Specific dates have still not been set for the season, but it is inching closer to final status with these offerings: “Spunk,” George C. Wolfe’s adaptation of tales by Zora Neale Hurston opens mid-October on the Lyceum Stage; “Queen’s Garden,” an autobiographical one-woman show by Brenda Aoki Wong in the Lyceum Space; “A Christmas Carol,” to be directed by San Diego Rep producing director Sam Woodhouse on the Lyceum Stage; the new Latins Anonymous show January on the Lyceum Stage; S. Ansky’s “The Dybbuk,” in February on the Lyceum Space; Stephen Sondheim’s “Sweeney Todd,” in April and May on the Lyceum Stage; and Eugene Ionesco’s “The Chairs,” at the end of May and in June in the Lyceum Space.

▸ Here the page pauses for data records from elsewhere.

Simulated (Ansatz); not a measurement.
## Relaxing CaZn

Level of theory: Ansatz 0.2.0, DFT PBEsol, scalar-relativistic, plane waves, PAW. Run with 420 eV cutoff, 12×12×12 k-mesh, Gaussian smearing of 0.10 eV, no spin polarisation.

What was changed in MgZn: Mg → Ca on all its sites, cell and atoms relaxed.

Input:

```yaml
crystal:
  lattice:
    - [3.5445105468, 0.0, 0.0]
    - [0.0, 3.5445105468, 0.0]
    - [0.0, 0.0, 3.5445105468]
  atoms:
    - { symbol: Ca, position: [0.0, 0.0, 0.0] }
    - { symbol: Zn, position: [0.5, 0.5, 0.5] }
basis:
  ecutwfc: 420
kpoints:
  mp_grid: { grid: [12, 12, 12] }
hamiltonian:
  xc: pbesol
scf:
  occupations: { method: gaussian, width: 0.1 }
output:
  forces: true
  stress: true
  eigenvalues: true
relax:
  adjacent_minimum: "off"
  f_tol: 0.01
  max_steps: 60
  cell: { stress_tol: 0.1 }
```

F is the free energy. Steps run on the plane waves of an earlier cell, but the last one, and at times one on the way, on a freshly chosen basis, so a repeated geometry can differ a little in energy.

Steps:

Performance artist Holly Hughes will perform “Snatches,” her first new work since “World Without End,” Aug. 22-23 as the final offering of the Fresh Dish Performance Series at Sushi Performance Gallery.

Amy Shock, a co-founder and co-producer of Fresh Dish, said she substituted “Snatches” for Fresh Dish’s planned season closer, a San Diego revue of local gay and lesbian work, when Hughes called to tell Shock she wanted to try out her latest work-in-progress as part of the Fresh Dish series.

“She came to us because she said she wants a really ‘queer’ audience--that’s exactly how she put it. But I think a lot of other people will be interested in it too,” Shock said.

Shock, an MFA candidate in set design at UC San Diego, first met Hughes when she did set design for “World Without End” in upstate New York five years ago. In the intervening years, Hughes achieved notoriety as one of the “NEA 4”--one of four artists whose funding was revoked by the National Endowment for the Arts.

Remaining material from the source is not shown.